John Hobbins’ fourth installment is about establishing coherent tests of canonicity. Too often the tests proposed by apologetics textbooks and other works commonly circulated in evangelicalism are simplistic and self-serving, designed to point readers (only) to the Protestant canon. The problem with that is twofold: (1) the primary data that *could* give us a good idea of how the ancients tested canonicty is omitted, and (2) the tough issues are sidestepped. Here are John’s tests (abbreviated — for his full treatment, go here).

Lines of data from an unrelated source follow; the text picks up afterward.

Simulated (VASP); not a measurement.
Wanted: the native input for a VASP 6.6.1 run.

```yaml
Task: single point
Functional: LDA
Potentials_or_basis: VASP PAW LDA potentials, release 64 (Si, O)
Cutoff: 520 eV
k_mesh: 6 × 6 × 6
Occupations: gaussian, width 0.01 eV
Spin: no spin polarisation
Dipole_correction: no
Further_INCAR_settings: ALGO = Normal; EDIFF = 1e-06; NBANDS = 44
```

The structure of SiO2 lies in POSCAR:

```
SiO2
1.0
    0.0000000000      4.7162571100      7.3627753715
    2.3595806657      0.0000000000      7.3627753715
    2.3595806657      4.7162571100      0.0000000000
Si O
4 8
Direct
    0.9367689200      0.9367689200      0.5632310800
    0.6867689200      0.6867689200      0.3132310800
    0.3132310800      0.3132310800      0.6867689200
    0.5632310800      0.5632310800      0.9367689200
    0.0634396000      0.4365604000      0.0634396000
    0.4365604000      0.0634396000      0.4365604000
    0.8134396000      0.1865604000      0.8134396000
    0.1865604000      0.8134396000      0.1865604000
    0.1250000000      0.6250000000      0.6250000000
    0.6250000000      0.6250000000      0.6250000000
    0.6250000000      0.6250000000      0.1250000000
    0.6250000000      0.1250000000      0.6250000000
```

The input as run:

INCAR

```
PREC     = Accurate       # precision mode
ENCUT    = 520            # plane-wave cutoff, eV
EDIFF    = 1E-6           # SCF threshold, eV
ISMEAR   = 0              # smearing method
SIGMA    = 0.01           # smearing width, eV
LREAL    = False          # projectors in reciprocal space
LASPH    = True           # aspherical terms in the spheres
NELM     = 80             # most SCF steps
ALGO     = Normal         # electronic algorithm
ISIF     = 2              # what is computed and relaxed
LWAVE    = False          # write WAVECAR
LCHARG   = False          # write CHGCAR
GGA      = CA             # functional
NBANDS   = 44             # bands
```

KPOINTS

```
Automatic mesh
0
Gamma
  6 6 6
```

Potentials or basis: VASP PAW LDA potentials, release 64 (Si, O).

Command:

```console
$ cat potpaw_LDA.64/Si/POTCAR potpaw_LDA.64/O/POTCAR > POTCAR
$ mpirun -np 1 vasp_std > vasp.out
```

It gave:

John’s fourth installment covers five points. Here are excerpts of his first two tests:
(1) The existence of pesharim, midrashim, or other forms of commentary on a particular text is strong evidence for said text ruling faith and life in a given context. Thematic pesharim among the Dead Sea Scrolls comment on passages from the following writings; each, in other words, was understood as canonical in the functional sense: Deut, 2 Sam, Exod, Amos, Pss, Ezek, Dan, and Isa (4Q174); Deut, Num, and Josh (4Q175); Isa and Zech (4Q176); and Pss, Isa, Mic, Zech, Ezek, and Hos (4Q177). Continuous pesharim are attested for the following writings: Isa, Hos, Mic, Nah, Hab, Zeph, and Pss. . . . In rabbinic Judaism, exegetical and homiletical energies focused on the books of Moses. . . . The exegetical and homiletical ouput of early Christianity was also prodigious. . . . It is noteworthy that among the extant examples of the chief genres of exegetical literature of the first six centuries – continuous commentaries, scholia, and quaestiones Ben Sira, Wisdom of Solomon, Judith, Tobit, and 1-2 Maccabees are not treated, nor for that matter, are 1 Esdras, 2 Esdras (= Ezra-Nehemiah), or Esther. Commentaries on Chronicles and Baruch are extant from one author only (Theodoret). On the other hand, comment by three authors on the Song of the Three is extant (Hippolytus, Origen, and Theodoret); on Susanna, Bel, and the Dragon, by two (Hippolytus and Origen).
(2) Alongside writings enjoying pride of place among Jews and Christians alike, additional writings came to serve as quarries of prooftexts for the establishment of truth and action. . . . Non-inclusion in a core set of authoritative writings notwithstanding, quotes from a text in teaching documents nonetheless imply that said text was deemed suitable for purposes of instruction in a given time and place. For example, attributed and unattributed quotes from Hebrew Ben Sira occur in the Talmuds and other rabbinic documents. The example is instructive. A book might be deemed worthy of study but not considered a basis for establishing a direction of thought or action, nor fit to read in assembly. In a nutshell, that is what discussions of Ben Sira in the Talmuds demonstrate. . . . On the other hand, attributed quotes of Ben Sira, sometimes introduced by a phrase like scripture says, are found in teaching documents of the early church. The example of Testimonia ad Quirinum was already given. To be sure, Athanasius (Festal Letter, 39), Rufinus (Comm. in Symb. Ap. 37-38), and Jerome (Prologue to the Books of Solomon [Vulg.]) move in a different direction. According to them, Ben Sira might be deployed in catechesis, and they acknowledge it was read in the churches, but they deny that it should be used to establish a point of dogma. Others, however, dissented, Augustine foremost among them (De Doct. Chr. 2, 8; De Civ. Dei, 18, 20, 1). For Augustine, and Cyprian before him, Ben Sira and Wisdom were just as useful as Proverbs for establishing a direction of thought or action . A canon agreed upon by all Christians, even by those of roughly the same tradition, did not exist in antiquity.
I’m not sure why John makes the statement he does at the end of point 2 (about there being no canon in existence in antiquity) on the heels of acknowledging that “deutero-canonical” books were not quoted for points of dogma, only “thought and action.” It is one thing to read wise writers to know how to think and live; it is another to articualte doctrine. The greater caution with respect to dogma (it seems to me) does point to canonical thinking.